Despite the absence of any statutory authority, the Board announced in 1989 that carriers, as well as the Board itself, could initiate representation proceedings in the wake of railroad mergers and acquisitions, on the theory that such events were likely to precipitate uncertainty as to the proper representation of employees. See Procedures for Handling Representation Issues Resulting from Mergers, Acquisitions or Consolidations in the Railroad Industry, 17 N.M.B. 44 (1989) (“Merger Procedures”). Appellants, a coalition of unions representing railroad employees, challenged the Merger Procedures as an illegal arrogation of authority not conferred by the Act. The District Court dismissed appellants’ suit as unreviewable under Switchmen’s Union of North America *659v. NMB, 320 U.S. 297, 64 S.Ct. 95, 88 L.Ed. 61 (1943). On appeal, in an opinion by then-judge Ruth B. Ginsburg, a divided panel of this court reversed, holding that judicial review was available and that the Board had exceeded its statutory authority. See Railway Labor Executives’ Ass’n v. NMB, 988 F.2d 133 (D.C.Cir.1993). Having accepted the Board’s suggestion for rehearing en banc, we again reverse.

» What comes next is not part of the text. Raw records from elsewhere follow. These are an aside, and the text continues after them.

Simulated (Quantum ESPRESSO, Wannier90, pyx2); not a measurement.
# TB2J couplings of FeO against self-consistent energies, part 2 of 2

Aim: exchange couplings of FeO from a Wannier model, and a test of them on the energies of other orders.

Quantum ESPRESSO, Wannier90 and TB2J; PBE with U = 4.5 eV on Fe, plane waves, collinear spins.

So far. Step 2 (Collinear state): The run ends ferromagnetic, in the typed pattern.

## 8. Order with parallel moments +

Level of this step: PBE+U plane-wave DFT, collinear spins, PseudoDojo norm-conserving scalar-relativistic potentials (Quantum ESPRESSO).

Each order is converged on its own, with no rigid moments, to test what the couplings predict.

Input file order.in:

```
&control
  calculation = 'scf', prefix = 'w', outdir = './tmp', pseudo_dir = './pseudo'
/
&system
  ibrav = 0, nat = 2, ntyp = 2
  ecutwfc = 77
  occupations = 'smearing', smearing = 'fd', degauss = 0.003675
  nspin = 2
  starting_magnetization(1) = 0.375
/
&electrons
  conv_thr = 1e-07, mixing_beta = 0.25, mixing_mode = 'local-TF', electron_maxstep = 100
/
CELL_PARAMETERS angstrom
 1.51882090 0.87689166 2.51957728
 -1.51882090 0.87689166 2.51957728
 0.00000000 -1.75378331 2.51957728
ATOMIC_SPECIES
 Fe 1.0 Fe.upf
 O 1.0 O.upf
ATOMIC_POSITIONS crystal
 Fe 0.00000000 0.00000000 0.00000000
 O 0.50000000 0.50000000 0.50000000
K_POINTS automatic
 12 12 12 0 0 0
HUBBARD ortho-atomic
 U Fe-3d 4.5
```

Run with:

The Supreme Court has made clear both that the Board’s authority under Section 2, Ninth is “exclusive” only “[iff the present dispute falls within § 2, Ninth,” General Comm. of Adjustment v. Missouri-Kan.-Tex. R.R., 320 U.S. 323, 336, 64 S.Ct. 146, 152, 88 L.Ed. 76 (1943) (emphasis added), and that the Board’s role under Section 2, Ninth is very narrow. See Switchmen’s, 320 U.S. at 304, 305, 64 S.Ct. at 98, 99, 88 L.Ed. 61. The Board does not even claim that the terms of Section 2, Ninth support the authority that it asserts, and it can point to no other provision in the RLA giving it the authority to promulgate the Merger Procedures. Instead, the Board would have us presume a delegation of power from Congress absent an express withholding of such power. This comes close to saying that the Board has the power to do whatever it pleases merely by virtue of its existence, a suggestion that we view to be incredible. Because we find that the Board’s attempt to expand its jurisdiction has no basis whatsoever in the language of the statute or its legislative history, and because the Board’s novel claim of authority is belied by longstanding agency practice, we hold that the Merger Procedures constitute a “gross violation” of Section 2, Ninth.1
Judicial review is available because the challenged action constitutes a “gross violation” of the Act. Having found such a violation, it is clear that appellants must prevail on the merits. Accordingly, we reverse the judgment of the District Court dismissing appellants’ complaint; we remand case number 91-5223 for entry of declaratory and injunctive relief in appellants’ favor; and we remand case number 91-5310 for reconsideration in light of the new judgment in case number 91-5223.
I. BACKGROUND
Enacted in 1926, the RLA is a comprehensive statute governing labor relations in the railroad and airline industries. In 1934, Congress amended the Act to create the National Mediation Board, a three-member agency whose primary function is to mediate labor disputes among employees and carriers covered by the RLA. See 45 U.S.C. § 154 (1988). Section 2, Ninth of the Act also endows the Board with limited jurisdiction to investigate representation disputes among employees “upon request of either party to the dispute,” and, following such investigation, to certify to the parties and to the carrier the identity of the designated bargaining representative. Id. at § 152 Ninth.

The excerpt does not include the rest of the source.